Greg and I had a long and fruitful meeting with RE this morning about upcoming rebuilds and reconfiguration of the TAPoR boxes. This is the basic plan:
- In the short term, RE will collapse the two DB servers into one, freeing up one of the more powerful machines. Greg is currently going through dbs on the servers to determine what obsolete ones can be dumped, to simplify the process. If there's time, they'll all roll onto one server, then the other will be rebuilt with a 64-bit OS, and they'll be moved to that one, freeing the first; if time is a problem, then they'll just complete the first migration.
- The freed-up db server will be rebuilt as a 64-bit Tomcat box, and will house (initially) two Tomcats, "legacy" and "active". Both will end up with more memory than the current running Tomcats.

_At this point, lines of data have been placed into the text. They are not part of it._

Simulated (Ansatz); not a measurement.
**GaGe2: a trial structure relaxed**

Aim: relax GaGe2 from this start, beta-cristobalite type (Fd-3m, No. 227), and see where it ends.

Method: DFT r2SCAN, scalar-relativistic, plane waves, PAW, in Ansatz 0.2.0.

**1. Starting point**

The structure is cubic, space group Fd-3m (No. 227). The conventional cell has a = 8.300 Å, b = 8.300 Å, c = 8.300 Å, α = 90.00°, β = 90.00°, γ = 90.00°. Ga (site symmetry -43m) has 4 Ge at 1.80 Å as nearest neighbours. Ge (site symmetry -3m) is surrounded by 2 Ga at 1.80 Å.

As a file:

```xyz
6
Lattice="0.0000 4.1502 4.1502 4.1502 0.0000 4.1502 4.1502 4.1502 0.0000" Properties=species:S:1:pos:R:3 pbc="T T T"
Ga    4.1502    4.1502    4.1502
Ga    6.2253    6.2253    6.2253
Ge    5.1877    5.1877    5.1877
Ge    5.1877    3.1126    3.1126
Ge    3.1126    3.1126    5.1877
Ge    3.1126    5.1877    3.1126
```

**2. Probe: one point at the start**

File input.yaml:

- All current Tomcat projects will be migrated from Lettuce to the new server, with the current OLD Cocoon (from Tomcat Prod) going into Legacy, and all the other projects going into Active.
- When MJ has finished his porting work, the Graves and Abstracts projects will be installed on the new Tomcat server in Legacy, and links and virtual domains re-pointed. Then there are a couple of other services running on Mustard which need to be moved (eg Mongrel/Ruby). Those can be copied to Lettuce. Once that's done, Mustard will be ready for a rebuild.
- Mustard will be rebuilt with the latest Apache, PHP, etc., and brought up as a "cluster of one"; existing PHP/web projects will be copied to it from Lettuce, and tested. A side benfit of this is that all apps running on our cluster will have the advantage of the wildcard SSL cert., currently only available under hcmc.uvic.ca
- The cluster of one will go live, and Lettuce will then be brought down for a rebuild, as a clone of Mustard. Then it will be added to the cluster, so we have true failover for our web projects.
Other issues discussed
A problem has recently arisen with the NFS machine (arugula) where backups are taking nearly 12 hours, likely due to insufficient RAM. RE feels that there might enough spare RAM available to him to add up to 2GB to arugula - this will hopefully alleviate the problem. While down for the RAM we might also install RHEL5 and the new TSM client. If so, the downtime is likely to be a full day.
Currently, we have homedirs in the same filesystem as application dirs (like www). RE suggested that we look at splitting homedirs from app dirs so that our *mission critical* filesystems are as small as possible. We would also deploy the archive fs previously discussed as soon as enough space is freed up to make this possible. This would create at least 3 permanent filesystems: home, app and archive.
We also made a request for a script that will allow us to sudo run it and change permissions on certain dirs to make them writable by other users - very handy to have this functionality when deploying apps and data for other users.
/home1t/ is currently just about full. We also have requests coming in to expand the filesystem. We discussed with RE the best way of managing this unfortunate combination of events, and we arrived at a potential solution. Advice has been offered to concerned parties and we will wait for a response before proceeding.